This article was published on May 14, 2013

Sandvine: Netflix owns one-third of North American traffic at peak, has doubled its mobile share in 12 months


Sandvine: Netflix owns one-third of North American traffic at peak, has doubled its mobile share in 12 months

Once again, broadband Internet service tracking firm Sandvine has released its latest report for North America, and once again, Netflix is ruling Internet usage. This time, however, there looks to be small indication that Netflix is gaining on the mobile Web as well.

Sandvine says that the dominance of real-time entertainment is due “in large part” to the continued market leadership of Netflix. The company’s streaming service accounts for almost a third of peak downstream traffic on fixed networks:

sandvine_2013_fixed

As you can see, during the Internet’s peak, Netflix accounts for 32.3 percent of downstream traffic in North America — much more than any other single site or service. It’s worth noting that Netflix has been maintain this one-third mark for a few years now, and its share actually decrease recently.

Yet Sandvine says this doesn’t matter:

While we observed that their share of traffic decreased by a fraction of a percent since our 2H2012 study, it should not be interpreted as a decline in the popularity of the service at the expense of their competitors. In fact, competing pay-video services such as Amazon (1.31%) and HBO Go (0.34%) saw their relative share decline in a greater amount than that of Netflix.

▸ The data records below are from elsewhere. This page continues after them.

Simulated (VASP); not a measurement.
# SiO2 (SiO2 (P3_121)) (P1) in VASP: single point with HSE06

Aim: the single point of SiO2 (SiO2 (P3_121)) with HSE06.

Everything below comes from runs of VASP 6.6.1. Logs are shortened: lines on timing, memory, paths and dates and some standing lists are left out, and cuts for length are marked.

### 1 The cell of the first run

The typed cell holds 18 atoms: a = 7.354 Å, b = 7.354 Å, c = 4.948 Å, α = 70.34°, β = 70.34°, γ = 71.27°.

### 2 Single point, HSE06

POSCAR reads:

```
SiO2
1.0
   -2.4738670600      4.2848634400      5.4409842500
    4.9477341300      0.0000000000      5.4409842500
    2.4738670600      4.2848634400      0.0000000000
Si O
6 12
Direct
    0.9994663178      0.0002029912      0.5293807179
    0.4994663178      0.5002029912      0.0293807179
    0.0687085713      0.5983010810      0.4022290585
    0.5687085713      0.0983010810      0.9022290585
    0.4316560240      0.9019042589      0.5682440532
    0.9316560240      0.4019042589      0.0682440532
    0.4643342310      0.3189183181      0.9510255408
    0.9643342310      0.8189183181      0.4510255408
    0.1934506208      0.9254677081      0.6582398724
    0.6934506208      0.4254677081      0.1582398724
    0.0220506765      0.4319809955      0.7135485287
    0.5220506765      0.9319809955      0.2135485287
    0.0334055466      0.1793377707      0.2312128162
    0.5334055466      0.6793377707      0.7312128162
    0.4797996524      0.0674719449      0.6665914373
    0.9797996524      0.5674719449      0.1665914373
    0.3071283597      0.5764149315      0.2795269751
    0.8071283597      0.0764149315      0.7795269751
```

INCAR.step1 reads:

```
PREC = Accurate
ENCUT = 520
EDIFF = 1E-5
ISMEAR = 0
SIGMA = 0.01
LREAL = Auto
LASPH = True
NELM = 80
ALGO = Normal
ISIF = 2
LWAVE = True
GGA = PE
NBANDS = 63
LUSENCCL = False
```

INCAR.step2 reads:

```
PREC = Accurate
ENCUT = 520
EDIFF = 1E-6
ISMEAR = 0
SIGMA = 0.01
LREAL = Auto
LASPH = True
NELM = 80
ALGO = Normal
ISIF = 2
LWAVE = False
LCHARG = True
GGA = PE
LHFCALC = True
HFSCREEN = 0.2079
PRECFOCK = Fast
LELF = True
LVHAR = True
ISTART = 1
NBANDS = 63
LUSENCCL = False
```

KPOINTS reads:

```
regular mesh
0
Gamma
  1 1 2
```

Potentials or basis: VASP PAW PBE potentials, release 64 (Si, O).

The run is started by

The below pie graph puts the streaming firm’s first place status into better perspective.

sandvine_2013_pie

No, the real story here is that Netflix’s North American mobile data usage share almost doubled from 2.24 percent to 3.98 percent in the last 12 months. Sandvine believes that that this number will increase going forward and that longer form video as a whole will become more commonplace on mobile networks in North America.

Here’s the same breakdown as above, but for mobile:

sandvine_2013_mobile

Watching TV episodes and movies on your mobile screen is less than ideal, but it is becoming more and more viable. As smartphones grow in size and connections become faster, and as tablets become more ubiquitous, Netflix could find itself taking on YouTube in a few years.

By the next report, we wouldn’t be surprised if it muscled its way past Google Play and SSL traffic to move into the top five for downstream mobile traffic.